Facebook, We Find Out

UPDATE 7/2 13:00 – And now comes the apology from lean in lady, Sheryl Sandberg … Truly, how does this quote from the article not make you gag and continue to not believe anything anyone at Facebook, says about caring about it’s users:

And we will continue to make sure users understand that we care about their privacy. We care about their experience, and we want to do everything we can to give them the best experience we can.”

We find out you can’t truly delete everything in your Facebook account.

We find out Facebook doesn’t care about your privacy until its caught.
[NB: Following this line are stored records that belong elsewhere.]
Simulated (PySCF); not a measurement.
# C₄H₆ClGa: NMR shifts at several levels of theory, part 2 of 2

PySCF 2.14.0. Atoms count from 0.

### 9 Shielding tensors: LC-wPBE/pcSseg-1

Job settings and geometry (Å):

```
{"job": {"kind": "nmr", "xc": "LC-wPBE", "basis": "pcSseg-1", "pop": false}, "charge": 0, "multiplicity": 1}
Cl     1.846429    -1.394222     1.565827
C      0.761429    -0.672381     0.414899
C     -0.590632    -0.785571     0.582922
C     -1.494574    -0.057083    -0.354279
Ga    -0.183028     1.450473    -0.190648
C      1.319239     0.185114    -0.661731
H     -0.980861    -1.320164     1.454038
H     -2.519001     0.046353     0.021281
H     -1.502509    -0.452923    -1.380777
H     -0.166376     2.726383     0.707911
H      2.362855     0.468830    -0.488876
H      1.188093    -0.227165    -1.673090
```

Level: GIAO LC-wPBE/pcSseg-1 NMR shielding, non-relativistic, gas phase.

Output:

We find out they don’t trust their own algorithms to add “dislike” buttons.

We find out they think deliberately changing the mood of their users toward more negative posts is no big deal.

Yes, that’s the latest. In 2012, Facebook and two university psychologists conducted an experiment where they grouped negative posts together in 689,000 users’ news feeds to see if that would result in more negative posts from their 689,000 subjects. There are questions about any value at all to the study, about differences between data and manipulating people to act. The Army and the “Center for Tobacco Control Research and Education” both contributed money to the study.

Here’s some articles on the subject. For once read the comments. I’m on a few of them making points, getting increasingly outraged that people don’t want to examine what’s going on. In order (to the bes tof my knowledge) of publication:

The actual study, published in the Proceedings of the National Academy of Sciences Journal June 2 (before print), titled “Experimental evidence of massive-scale emotional contagion through social networks” (I also downloaded the PDF separately if that link disappears.

June 17 15:26 ET … c|net’s “Facebook – see a happy post, write a happy post” Published before details of how the data was gathered.

June 28 05:00 ET (I think, it says 12:0 PM BST) … Telegraph’s “Facebook conducted secret psychology experiment on users’ emotions” (a lot of comments)

June 28 12:58 ET … Business Insider’s “Facebook Ran A Huge Psychological Experiment on Users And Manipulated The Emotions of more than 600,000 People” (assuming ET)

Read more: http://www.businessinsider.com/facebook-study-emotional-states-transfer-2014-6#ixzz363tjBzbe”

June 28 14:00 ET … Forbes’ “Facebook Manipulated 689,0003 Users’ Emotions for Science

June 28 14:51 ET … The Atlantic’s “Everything we Know about Facebook’s Secret Mood Manipulation Experiment” (a lot of comments)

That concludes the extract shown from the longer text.